By Pam Giddy
13 years ago Labour swept to power promising “New Labour, New Britain”. Transformation of our constitution was a major plank of the commitments undertaken, and while devolution, freedom of information and the Human Rights Act have changed the UK forever, we still feel far from the democratic and accountable House of Lords we were promised.
Defenders of the status quo claim that, despite its rag tag composition, the House of Lords is an important check on the executive and seems to see higher quality debate than the Commons. But calling for a democratic and accountable Lords in no way runs contrary to the logic of checks and balances – it simply asks that lawmakers themselves be checked and balanced with real public accountability.

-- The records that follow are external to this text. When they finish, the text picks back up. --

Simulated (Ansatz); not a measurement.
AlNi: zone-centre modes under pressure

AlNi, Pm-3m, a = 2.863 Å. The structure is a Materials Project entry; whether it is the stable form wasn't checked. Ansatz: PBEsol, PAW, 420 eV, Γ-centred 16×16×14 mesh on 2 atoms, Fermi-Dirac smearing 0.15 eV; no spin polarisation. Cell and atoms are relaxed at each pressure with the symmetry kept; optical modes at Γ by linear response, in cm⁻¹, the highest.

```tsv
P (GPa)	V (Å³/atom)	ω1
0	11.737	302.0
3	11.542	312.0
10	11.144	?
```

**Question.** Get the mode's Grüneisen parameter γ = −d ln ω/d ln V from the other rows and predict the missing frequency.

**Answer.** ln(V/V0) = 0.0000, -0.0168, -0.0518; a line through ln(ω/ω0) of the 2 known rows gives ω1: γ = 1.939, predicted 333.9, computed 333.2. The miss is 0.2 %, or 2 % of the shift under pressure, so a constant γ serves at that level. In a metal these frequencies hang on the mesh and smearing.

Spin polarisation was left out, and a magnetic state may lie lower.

Likewise, when the public clearly yearn for the presence of people with real world experience in Parliament the problem is clearly not that democracy and expertise are incompatible. We simply need to be imaginative in creating the process by which one would be elected to the Lords, so it doesn’t replicate or compete with its noisy neighbour down the corridor.
While we debate pros and cons, let’s not forget the scandals that have spewed out from the Lords these recent years – cash for questions, cash for honours, the outrage of non-dom donors buying our politics from its benches, and most recently the “cash for influence” affair. Let’s not forget the indignation we all felt as John Butterfill confidently boasted “It is quite likely that I will go to the Lords…another string to my bow as far as you’re concerned”.
That’s why we at Power2010, together with LabourList and Progress among others are laying down the gauntlet – No more Lords! The Labour government has an incredible opportunity to prove itself as a party of democratic renewal in the wake of these Lordly scandals and in the political landscape still framed by the expenses crisis.
As the dissolution of parliament approaches all three main parties will be readying themselves to send in their next wave of appointments. If the Labour leadership really believes in a democratic House of Lords, should it not decide today that there will be no additional appointment to the upper chamber?
The Labour Party should take a stand and prove its credibility by issuing a challenge to the Conservatives and Lib Dems – “we won’t if you won’t”. No party can be taken seriously on a “democratic House of Lords” while continuing to stuff it full of new appointments, and the first party to rise to this challenge would send a clear message to the public – the days of the rotten parliament are over and we are the party to change things for good. As Alex Smith wrote, Lords reform goes to the heart of Labour’s story. 100 years ago, in 1910, the party ran a simple campaign, “The Lords Must Go” – it’s time to win it.
Some feel that given the challenges we face as a country – the economy, the environment, public services – tinkering with the second chamber is way down the list. But these people forget the equally damaging crisis we face today – a crisis in our politics which threatens to challenge the legitimacy of our democracy. Reforming the Lords, starting with a moratorium on further appointments would sent a strong message to all voters – that the Labour Party believe in action and not just words when in comes to political reform and rebuilding trust. No more Lords.